Second, it proved to be a valuable exercise to re-examine the requirements of an in-browser database. Prior to this, my approach to addressing the state management needs of a front-end was based on my experience in writing them. But here, I had concrete needs in front of me.

I wanted to see if I could get something workable with just Automerge and vanilla SQLite WASM. After implementing it, a glaring problem is that we now have two states to sync with each other: the application state for rendering and SQLite for querying and persistence. When the CRDT is over the entire application state, this is not a problem. No matter the change that comes in, it just gets merged and persisted. But I opted for more granularity by making every task a CRDT. This is for a couple reasons:

  • Clients don't need the entire application state all at once. Having a top-level CRDT means shipping the entire application state over from the archive server, even though you don't need most of the data in it.
  • A top-level CRDT makes the data inside of it un-queryable if stored as is. By making every task a CRDT, I can store the data the CRDT represents in a json column separate from the CRDT itself. This doubles the storage requirement, but we can now do queries for a partial fetch of the entire dataset.

However, that now means the top level list of tasks is not managed by CRDTs and hence need to be manually inserted into the application state. There's currently no way to do partial CRDTs that's readily available as an open source library. I think the only viable way is for CRDT changes not to directly change the application state, but for it to find and update the correct task CRDT based on the task id.
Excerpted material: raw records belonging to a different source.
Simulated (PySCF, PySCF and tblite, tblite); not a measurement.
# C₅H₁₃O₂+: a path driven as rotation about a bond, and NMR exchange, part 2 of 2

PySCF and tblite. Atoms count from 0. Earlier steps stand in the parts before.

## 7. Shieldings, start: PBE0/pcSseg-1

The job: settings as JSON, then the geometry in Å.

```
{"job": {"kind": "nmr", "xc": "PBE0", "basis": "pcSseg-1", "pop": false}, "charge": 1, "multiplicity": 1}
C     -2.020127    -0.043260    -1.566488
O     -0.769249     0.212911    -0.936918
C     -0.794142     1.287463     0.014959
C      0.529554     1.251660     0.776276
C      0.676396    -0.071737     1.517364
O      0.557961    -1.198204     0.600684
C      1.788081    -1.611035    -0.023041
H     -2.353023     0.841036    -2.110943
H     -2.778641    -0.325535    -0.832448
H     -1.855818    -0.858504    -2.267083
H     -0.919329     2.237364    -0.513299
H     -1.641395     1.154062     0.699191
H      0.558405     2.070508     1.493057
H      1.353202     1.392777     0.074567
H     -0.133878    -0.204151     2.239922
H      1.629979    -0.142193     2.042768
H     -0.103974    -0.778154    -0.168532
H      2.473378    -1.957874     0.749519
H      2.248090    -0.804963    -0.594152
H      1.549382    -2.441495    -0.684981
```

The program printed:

Ideally, the query should be reactive, but for now, we can re-query the database and have that fill out the application state whenever there's any new state change. However, this might be too slow, so for now, I optimistically update the application state directly first, and then have the re-query come in with the data later.

To me, this still points to a need for an in-browser database that acts as state management beyond useState/useReducer and their ilk, without a lot of the manual juggling of CRDTs. So far, it's promising, and the goal is to start using this as the task tracker for the todo list itself soon.